SEOUL/HONG KONG (Reuters) - Lotte Shopping Co Ltd (023530.KS) said it is postponing an up to $1 billion real estate investment trust listing in Singapore due to unfavourable market conditions, the second large IPO to be pulled in Asia this week.
Volatile equity markets this year have helped undermine sentiment for some of the region’s less attractive listings, but Asia-Pacific IPO markets as a whole are still expected to have an upbeat 2014. Issuance for the year so far has doubled to $15.4 billion over the same period a year earlier.
“People are just being more tactical,” said Keith Pogson, managing partner for financial services at consultancy EY in Hong Kong.
“If we can see sensible valuations, where investors believe they can get some safety in terms of rewards for taking the IPO risk in getting involved, I think we will see plenty of deals flying out the door.”
Lotte Shopping’s postponement follows the cancelling of Chinese pork giant WH Group Ltd’s (0288.HK) Hong Kong IPO, even after it cut the offer size by two-thirds to up to $1.9 billion. In addition to market volatility, rich valuations and negative publicity over executive compensation also helped scupper the deal.

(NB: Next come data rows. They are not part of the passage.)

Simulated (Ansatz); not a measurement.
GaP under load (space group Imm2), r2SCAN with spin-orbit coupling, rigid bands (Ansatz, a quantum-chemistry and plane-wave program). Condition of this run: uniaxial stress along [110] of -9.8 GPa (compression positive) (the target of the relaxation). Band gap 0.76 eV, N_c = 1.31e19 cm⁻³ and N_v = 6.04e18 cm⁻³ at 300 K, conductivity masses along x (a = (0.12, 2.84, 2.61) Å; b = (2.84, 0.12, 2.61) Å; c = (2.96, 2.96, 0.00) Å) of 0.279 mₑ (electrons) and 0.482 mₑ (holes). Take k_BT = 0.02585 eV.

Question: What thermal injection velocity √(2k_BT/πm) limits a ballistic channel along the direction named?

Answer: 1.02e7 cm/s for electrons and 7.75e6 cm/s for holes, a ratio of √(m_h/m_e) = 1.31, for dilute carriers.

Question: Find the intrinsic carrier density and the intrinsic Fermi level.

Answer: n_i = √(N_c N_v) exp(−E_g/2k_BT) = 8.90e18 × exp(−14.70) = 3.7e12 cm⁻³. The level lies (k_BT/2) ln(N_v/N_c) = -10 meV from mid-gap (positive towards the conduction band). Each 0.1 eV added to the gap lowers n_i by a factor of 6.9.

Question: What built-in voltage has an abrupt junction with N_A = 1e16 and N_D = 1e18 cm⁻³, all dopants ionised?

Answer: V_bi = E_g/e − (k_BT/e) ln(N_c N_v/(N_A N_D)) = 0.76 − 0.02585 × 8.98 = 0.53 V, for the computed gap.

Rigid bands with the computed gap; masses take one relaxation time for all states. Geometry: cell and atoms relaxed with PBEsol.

The operator of South Korea’s largest department store chain, said it may reconsider an IPO for the REIT if market conditions improve, but is currently looking at a sale and lease back deal through a local public real estate fund as an alternative.
The MSCI Asia ex-Japan .MIAPJ0000PUS stock index has been on a roller coaster ride for much of the year, losing as much as 7 percent in early February but recovering in March. It is now up 1.5 percent for year to date.
Among Asian IPO markets, Singapore in particular has struggled in recent years as most big-ticket listings in Asia opt for Hong Kong where there is more robust demand from Chinese and international investors.
REIT listings had been one of the few bright spots for Singapore though expectations for higher interest rates as the U.S. Federal Reserve unwinds its massive stimulus programme have helped temper demand.
“Investors are generally skittish about investing in REIT IPOs on fears that interest rates are headed higher and growth opportunities in the market across most property segments are muted,” Pratik Ray, senior property analyst at HSBC in Singapore.
For the year to date, some 38 initial public offerings have been cancelled or withdrawn in the region while 138 deals have been completed, Thomson Reuters data showed. For the whole of 2013, 75 were cancelled or withdrawn while 407 were completed.
This year the reopening of equity markets in mainland China after a 14-month hiatus and increased activity in Hong Kong is set to boost listings in the region, although initial expectations for a boom in China IPOs are being scaled back somewhat as regulators have taken a cautious approach to approvals.
Australia and New Zealand have also had a bump in new listings, helped in part by the sale of government or state government assets.
In contrast, IPOs in Singapore have had a slow start, with just $773.6 million of deals so far this year compared to $2.46 billion over the same period in 2013.
In Thailand, due to political turmoil, volumes have plunged to $485.9 million for the year to date from $2.18 billion for the same period last year.